May 29, 2017

What Cookbooks Are on My Shelf?

If you are like me, you just love taking a peek at the books that people have in their homes, especially the cookbooks. So today I thought I’d give you a look-see at some of the cookbooks in my kitchen and also mention some of the online resources I use again and again for inspiration.

Cookbooks

How to Cook Everything by Mark Bittman

This classic cookbook is one of my recommendations for the beginner cook. It teaches you to be a more intuitive cook by starting with a basic recipe and then showing you all the variations that are possible by simply swapping or adding a few key ingredients. It covers, well, everything from how to sharpen a knife, to how to make a simple sauce, to providing definitions and explanations for all things cooking related. The 2000+ recipes could keep you busy in the kitchen for months to come.

Way to Cook by Cooking Light

If you are a beginner cook or looking to learn new skills in the kitchen, this is also a great book to start with. It is a very visual book which I also prefer in a cookbook and covers all the basics such as how to store, separate and scramble eggs, how to debeard a mussel, and how to freeze pesto. It organizes the recipes by cooking method (steam, saute, stir-fry, broil, etc.) allowing you to fully immerse yourself in one technique and master it.

Breakfast by William Sonoma

I LOVE breakfast. Honestly. I could eat breakfast for breakfast, lunch and dinner. So I had to have a cookbook completely focused on eggs, pancakes, waffles, and muffins. I’ve had this cookbook for many years now but still find that I turn to it again and again when I want to make something special in the morning. One of my all time favorite recipes…German Apple Pancake. Yum.
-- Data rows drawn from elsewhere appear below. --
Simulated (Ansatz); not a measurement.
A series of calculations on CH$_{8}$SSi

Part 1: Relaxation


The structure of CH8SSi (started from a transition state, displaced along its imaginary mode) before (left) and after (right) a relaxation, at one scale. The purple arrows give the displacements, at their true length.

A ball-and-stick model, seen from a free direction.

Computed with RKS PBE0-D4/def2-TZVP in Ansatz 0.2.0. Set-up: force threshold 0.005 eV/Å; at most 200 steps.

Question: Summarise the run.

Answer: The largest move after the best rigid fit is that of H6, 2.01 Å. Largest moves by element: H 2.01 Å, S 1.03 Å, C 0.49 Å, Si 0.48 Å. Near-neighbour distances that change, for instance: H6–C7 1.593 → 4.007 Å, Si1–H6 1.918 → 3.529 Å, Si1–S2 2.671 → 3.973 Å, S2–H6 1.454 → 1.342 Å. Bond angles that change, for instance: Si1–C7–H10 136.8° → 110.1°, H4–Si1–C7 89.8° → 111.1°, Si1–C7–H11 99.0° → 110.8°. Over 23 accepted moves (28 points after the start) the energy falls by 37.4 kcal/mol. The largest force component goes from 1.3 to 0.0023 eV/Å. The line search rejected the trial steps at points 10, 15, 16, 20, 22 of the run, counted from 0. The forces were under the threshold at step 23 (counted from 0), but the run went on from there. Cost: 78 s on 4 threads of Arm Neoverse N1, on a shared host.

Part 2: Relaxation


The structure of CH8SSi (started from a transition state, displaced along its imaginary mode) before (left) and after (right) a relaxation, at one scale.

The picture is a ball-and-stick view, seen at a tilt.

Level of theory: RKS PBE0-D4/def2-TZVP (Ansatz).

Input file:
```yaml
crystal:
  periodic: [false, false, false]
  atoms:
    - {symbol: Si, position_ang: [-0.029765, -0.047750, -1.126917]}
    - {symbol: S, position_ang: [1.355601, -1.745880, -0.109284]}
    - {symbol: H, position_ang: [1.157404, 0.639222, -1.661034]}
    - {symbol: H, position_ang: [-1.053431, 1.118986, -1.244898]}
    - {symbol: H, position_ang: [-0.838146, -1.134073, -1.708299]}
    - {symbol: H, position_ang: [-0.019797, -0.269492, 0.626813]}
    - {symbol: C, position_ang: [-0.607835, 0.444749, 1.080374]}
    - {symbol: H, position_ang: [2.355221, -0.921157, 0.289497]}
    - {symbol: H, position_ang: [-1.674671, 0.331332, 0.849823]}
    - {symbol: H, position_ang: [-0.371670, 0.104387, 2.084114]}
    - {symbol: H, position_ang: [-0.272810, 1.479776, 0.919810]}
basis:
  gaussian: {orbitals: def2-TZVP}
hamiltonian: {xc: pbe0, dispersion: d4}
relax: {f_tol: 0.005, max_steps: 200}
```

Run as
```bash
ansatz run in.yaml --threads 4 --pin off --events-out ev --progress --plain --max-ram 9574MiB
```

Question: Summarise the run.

Barefoot Contessa: How Easy is That? by Ina Garten

Ever since I saw the amazing, up close and personal cinematography of the Barefoot Contessa cooking show, I was hooked. If only I could have Ina’s kitchen. Sigh. Not only to I love the style of her kitchen, I really like her approach to cooking. She aims for depth of flavor but not overly complicated menus. She likes to use the best ingredients and the simplest techniques making cooking a joy rather than a stressor. This cookbook emphasizes this approach by including recipes that have a wow factor but are fairly easy to put together.

The Essential Appetizers Cookbook

OK, this book may be difficult to come by since I found it years ago in the bargain bin (although I am not sure why) but it is a reference I turn to again and again when I am hosting a party. It contains hundreds of ideas for wonderful, bite-sized treats to serve your guests from antipasto ideas to canapes to tapas. It was printed in Canada and because of that some of the recipes need a bit of “interpretation” but I have found it easy enough to navigate.

First Meals by Annabel Karmel

This is a cookbook we have just about outgrown but I just loved this book when my daughter was a baby and toddler. I often would make my own homemade fruit and vegetable purees and this cookbook gave me a great deal of inspiration. The recipes are divided into age ranges and go from smoother foods to more textured foods. The presentation is often fun and playful and  all the recipes are healthy and well-balanced.

The Family Dinner by Laurie David

When I picked up this book a few months ago and looked through it, I thought to myself “This is the book that was in my head!” So much more than a cookbook, it emphasizes the importance of the family dinner and provides wonderful tips for getting your kids involved in the process from helping out in the kitchen to playing fun games around the table. There are many inspirational quotes and eye-opening research findings peppered throughout the book making it a cookbook that you actually sit down and read through cover to cover.

Online Resources

Epicurious

This site is typically the first place I will go when I am looking for a new recipe. While many of the recipes have ingredient lists the length of my arm, the results are always so worth it.

Food Network

If I am trying to track down a recipe by Ina, Giada or Tyler, I head to this site.

Food Buzz

The internet is teeming with gifted cooks with mouth-watering food blogs, a number of whom are hanging out at this site.

What cookbooks are sitting on your shelf? Inquiring minds want to know!

Comments

  1. How to Cook Everything is by far my favorite, too. I have other cookbooks but none of them get used nearly as much as HTCE. I like it because it’s much more than a cookbook — it’s a resource. If I’m not sure how long to cook something, etc., I know the answer will be in there. Everyone should have a copy.